Reputation: 503
Im trying to first grab all the links from a page, when get the URL for the "next" button and keep looping until there are no more pages. Been trying to get a nested loop going to achieve that but for some reason BeautifulSoup does never parse the second page.. only the first one and then stops..
Hard to explain but here is the code should be easier to understand what i am trying to explain :)
#this site holds the first page that it should start looping on.. from this page i want to reach page 2, 3, etc.
webpage = urlopen('www.first-page-with-urls-and-next-button.com').read()
soup = BeautifulSoup(webpage)
for tag in soup.findAll('a', { "class" : "next" }):
print tag['href']
print "\n--------------------\n"
#next button is relative url so append it to main-url.com
soup = BeautifulSoup('http://www.main-url.com/'+ re.sub(r'\s', '', tag['href']))

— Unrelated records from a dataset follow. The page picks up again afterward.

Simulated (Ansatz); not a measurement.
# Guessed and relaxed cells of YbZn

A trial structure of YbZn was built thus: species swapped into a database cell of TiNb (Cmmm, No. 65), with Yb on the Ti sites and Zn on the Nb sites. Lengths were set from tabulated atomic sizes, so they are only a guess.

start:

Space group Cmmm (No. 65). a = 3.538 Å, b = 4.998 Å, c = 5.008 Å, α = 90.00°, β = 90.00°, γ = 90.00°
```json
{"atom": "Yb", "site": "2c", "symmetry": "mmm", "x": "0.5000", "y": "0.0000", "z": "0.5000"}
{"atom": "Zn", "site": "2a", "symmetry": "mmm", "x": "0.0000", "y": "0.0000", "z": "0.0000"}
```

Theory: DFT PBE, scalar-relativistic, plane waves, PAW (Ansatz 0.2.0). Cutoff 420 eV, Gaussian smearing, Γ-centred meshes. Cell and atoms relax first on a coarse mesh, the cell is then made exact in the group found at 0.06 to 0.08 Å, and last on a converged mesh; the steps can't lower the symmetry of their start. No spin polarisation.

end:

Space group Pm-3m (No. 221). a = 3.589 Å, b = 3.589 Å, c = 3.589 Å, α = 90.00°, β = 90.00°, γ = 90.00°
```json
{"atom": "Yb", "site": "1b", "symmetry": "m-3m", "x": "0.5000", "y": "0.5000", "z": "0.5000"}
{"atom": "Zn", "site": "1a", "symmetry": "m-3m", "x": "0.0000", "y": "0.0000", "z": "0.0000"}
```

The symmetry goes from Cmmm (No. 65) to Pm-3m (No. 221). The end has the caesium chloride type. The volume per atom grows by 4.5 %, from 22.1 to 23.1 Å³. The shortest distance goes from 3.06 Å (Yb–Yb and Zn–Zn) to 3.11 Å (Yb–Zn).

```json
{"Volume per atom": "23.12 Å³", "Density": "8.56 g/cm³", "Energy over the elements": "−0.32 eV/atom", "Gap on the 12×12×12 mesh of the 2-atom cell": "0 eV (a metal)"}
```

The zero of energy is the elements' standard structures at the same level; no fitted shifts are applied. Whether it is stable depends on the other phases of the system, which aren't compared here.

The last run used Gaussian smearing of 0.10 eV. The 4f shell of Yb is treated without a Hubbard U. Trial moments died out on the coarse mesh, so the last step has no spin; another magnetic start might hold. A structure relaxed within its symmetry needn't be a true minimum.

#for some reason this variable only holds the tag['href']
print soup
for taggen in soup.findAll('a', { "class" : "homepage target-blank" }):
print tag['href']
# Read page found
sidan = urlopen(taggen['href']).read()
# get title
Titeln = re.findall(patFinderTitle, sidan)
print Titeln
Any ideas? So sorry for poor english, i hope i will not get hammered :) Please ask if i have explained it to poorly i will do my best to explain some more. Oh and i am new to Python - as of today (as you might have figured:)
Upvotes: 2
Views: 5345
Reputation: 413
For the line:
soup = BeautifulSoup('http://www.main-url.com/'+ re.sub(r'\s', '', tag['href']))
try:
webpage = urlopen('http://www.main-url.com/'+re.sub(r'\s','',tag['href'])).read()
soup = BeautifulSoup(webpage)
Upvotes: 0
Reputation: 311298
If you call urlopen
on the new url and pass the resulting file object to BeatifulSoup I think you'll be all set. That is:
wepage = urlopen(http://www.main-url.com/'+ re.sub(r'\s', '', tag['href']))
soup = BeautifulSoup(webpage)
Upvotes: 2